Can't locate the error in my dataset

I always get the following error when I try to download (or preview) the dataset arnastofnun/test.

Traceback (most recent call last):
File “/home/starkadur/.local/lib/python3.8/site-packages/datasets/builder.py”, line 1869, in _prepare_split_single
writer.write_table(table)
File “/home/starkadur/.local/lib/python3.8/site-packages/datasets/arrow_writer.py”, line 580, in write_table
pa_table = table_cast(pa_table, self._schema)
File “/home/starkadur/.local/lib/python3.8/site-packages/datasets/table.py”, line 2292, in table_cast
return cast_table_to_schema(table, schema)
File “/home/starkadur/.local/lib/python3.8/site-packages/datasets/table.py”, line 2245, in cast_table_to_schema
arrays = [
File “/home/starkadur/.local/lib/python3.8/site-packages/datasets/table.py”, line 2246, in
cast_array_to_feature(
File “/home/starkadur/.local/lib/python3.8/site-packages/datasets/table.py”, line 1795, in wrapper
return pa.chunked_array([func(chunk, *args, **kwargs) for chunk in array.chunks])
File “/home/starkadur/.local/lib/python3.8/site-packages/datasets/table.py”, line 1795, in
return pa.chunked_array([func(chunk, *args, **kwargs) for chunk in array.chunks])
File “/home/starkadur/.local/lib/python3.8/site-packages/datasets/table.py”, line 2005, in cast_array_to_feature
arrays = [
File “/home/starkadur/.local/lib/python3.8/site-packages/datasets/table.py”, line 2006, in
_c(array.field(name) if name in array_fields else null_array, subfeature)
File “/home/starkadur/.local/lib/python3.8/site-packages/datasets/table.py”, line 1797, in wrapper
return func(array, *args, **kwargs)
File “/home/starkadur/.local/lib/python3.8/site-packages/datasets/table.py”, line 2102, in cast_array_to_feature
return array_cast(
File “/home/starkadur/.local/lib/python3.8/site-packages/datasets/table.py”, line 1797, in wrapper
return func(array, *args, **kwargs)
File “/home/starkadur/.local/lib/python3.8/site-packages/datasets/table.py”, line 1948, in array_cast
raise TypeError(f"Couldn’t cast array of type {_short_str(array.type)} to {_short_str(pa_type)}")
TypeError: Couldn’t cast array of type string to null

I have tried to split the dataset up into smaller bits to find out where in the data the problem lies, but if I only upload the first half of the dataset, I don’t get any error, and if I only upload the second half of the data set, I don’t get any error either. So I can’t know where the problem lies in the data. All help is appreciated.

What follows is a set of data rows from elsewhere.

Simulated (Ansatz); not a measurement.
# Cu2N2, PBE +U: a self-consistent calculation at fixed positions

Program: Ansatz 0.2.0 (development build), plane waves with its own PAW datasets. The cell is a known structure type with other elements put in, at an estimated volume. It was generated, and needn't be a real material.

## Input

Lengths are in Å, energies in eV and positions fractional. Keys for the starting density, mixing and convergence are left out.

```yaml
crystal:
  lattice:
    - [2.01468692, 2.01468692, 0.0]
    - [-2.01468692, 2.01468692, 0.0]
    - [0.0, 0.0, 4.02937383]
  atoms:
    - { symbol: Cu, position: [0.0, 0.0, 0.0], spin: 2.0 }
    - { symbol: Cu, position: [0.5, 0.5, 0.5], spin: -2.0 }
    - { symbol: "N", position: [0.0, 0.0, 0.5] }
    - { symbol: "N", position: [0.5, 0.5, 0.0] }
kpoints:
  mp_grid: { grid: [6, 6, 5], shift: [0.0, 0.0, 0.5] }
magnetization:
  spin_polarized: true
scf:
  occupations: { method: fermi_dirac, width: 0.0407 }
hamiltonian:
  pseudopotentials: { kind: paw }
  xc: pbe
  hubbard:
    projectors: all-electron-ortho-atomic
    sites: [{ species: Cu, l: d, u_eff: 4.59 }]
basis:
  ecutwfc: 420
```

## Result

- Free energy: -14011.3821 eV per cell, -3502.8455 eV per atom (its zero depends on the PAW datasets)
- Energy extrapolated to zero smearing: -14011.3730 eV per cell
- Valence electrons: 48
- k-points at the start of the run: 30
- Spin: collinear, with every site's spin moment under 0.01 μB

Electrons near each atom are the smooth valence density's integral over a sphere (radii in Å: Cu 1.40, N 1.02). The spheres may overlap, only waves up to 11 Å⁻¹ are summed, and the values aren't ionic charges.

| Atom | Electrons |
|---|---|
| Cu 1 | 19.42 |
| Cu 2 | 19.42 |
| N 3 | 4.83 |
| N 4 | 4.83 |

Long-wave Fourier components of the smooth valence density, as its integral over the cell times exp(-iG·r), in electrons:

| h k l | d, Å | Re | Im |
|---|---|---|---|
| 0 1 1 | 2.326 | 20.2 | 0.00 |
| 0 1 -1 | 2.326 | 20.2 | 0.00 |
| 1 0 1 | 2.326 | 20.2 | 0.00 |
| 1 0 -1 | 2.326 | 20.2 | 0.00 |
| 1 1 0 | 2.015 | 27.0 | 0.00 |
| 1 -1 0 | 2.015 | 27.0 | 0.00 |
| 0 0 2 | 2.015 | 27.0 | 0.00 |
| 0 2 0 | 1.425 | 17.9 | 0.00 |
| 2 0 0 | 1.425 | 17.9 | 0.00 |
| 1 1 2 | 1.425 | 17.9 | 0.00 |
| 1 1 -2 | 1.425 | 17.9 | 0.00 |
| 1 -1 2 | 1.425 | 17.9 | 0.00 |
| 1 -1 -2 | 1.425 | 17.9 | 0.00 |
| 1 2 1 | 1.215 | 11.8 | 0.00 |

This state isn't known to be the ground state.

It appears to be a complicated issue that is probably unresolved. A workaround seems to be to pass the dataset as JSON.

Hi,

This is because the author has just uploaded a zip file to the dataset repo: arnastofnun/test at main, hence one would need to unzip it locally. Here’s how to download the file:

from huggingface_hub import hf_hub_download

filepath = hf_hub_download(repo_id="arnastofnun/test", filename="igc_news1_eidfaxi.zip", repo_type="dataset")
1 Like

Thank your for your answer.
I have tried to upload the file unzipped. I have deleted the zip-file and uploaded the jsonl-file, but the error remains. Actually this dataset is a snippet of a much larger dataset (arnastofnun/IGC-2022-1) with tens of much bigger zip-files, and there I only have this problem with three of the files. So it seems that the zip-files are not the problem.